Spain’s regional and local governments are struggling to pay back debts. The central government has not made much progress either.
El Economista reports 72% of Treasury Issuance in 2015 to Refinance CCAA and Municipalities.
Of estimated €55 billion debt increase for 2015, 72 percent of that amount will be to regional governments and municipalities through new mechanisms created to ease the burden of regional debt and also provide liquidity to local authorities for other policies (through the Fund Management, targeting the most indebted and Economic Promotion Fund for sustainable investments).
The €55 billion debt increase announced Friday is the same as last year, but is €8 billion superior to that which was announced last September.
Debt Increase Year by Year
Guru Huky has some interesting charts in his post Spain will Increase National Debt by €55 Billion.
Since 2008, Spanish debt has increased by €600 billion.
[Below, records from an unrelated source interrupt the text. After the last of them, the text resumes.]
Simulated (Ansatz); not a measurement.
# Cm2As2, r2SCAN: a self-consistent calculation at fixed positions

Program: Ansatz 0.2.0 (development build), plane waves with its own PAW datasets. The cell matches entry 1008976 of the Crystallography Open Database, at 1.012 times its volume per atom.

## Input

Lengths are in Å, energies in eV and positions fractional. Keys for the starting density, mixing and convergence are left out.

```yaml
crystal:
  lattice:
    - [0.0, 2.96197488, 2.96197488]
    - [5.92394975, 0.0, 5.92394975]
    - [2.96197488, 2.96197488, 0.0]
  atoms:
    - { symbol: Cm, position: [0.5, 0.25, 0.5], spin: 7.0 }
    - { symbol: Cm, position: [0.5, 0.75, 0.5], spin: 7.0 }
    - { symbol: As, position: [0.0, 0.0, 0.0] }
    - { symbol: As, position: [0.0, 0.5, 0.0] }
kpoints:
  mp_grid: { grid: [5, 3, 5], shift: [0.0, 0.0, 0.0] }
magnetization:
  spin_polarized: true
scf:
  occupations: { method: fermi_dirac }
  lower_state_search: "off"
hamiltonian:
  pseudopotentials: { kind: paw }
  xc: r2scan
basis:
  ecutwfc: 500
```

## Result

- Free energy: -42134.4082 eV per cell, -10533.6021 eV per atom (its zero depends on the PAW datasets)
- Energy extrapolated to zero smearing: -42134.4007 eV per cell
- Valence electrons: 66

Guru notes “Since 2012 we had a tax increase that completely screwed the middle class of this country. And yet we continue with a cruising speed of new debt generation of more than €50 billion a year.”
Interest Rate Perspective
click on chart for sharper image
In spite of the fact that yield on the 10-year government bond is a record low 1.67%, Spain tacks on more debt year after year.
For comparison purposes, the yield on 10-Year US notes is 2.25%.
Like Japan, Europe cannot stand higher interest rates.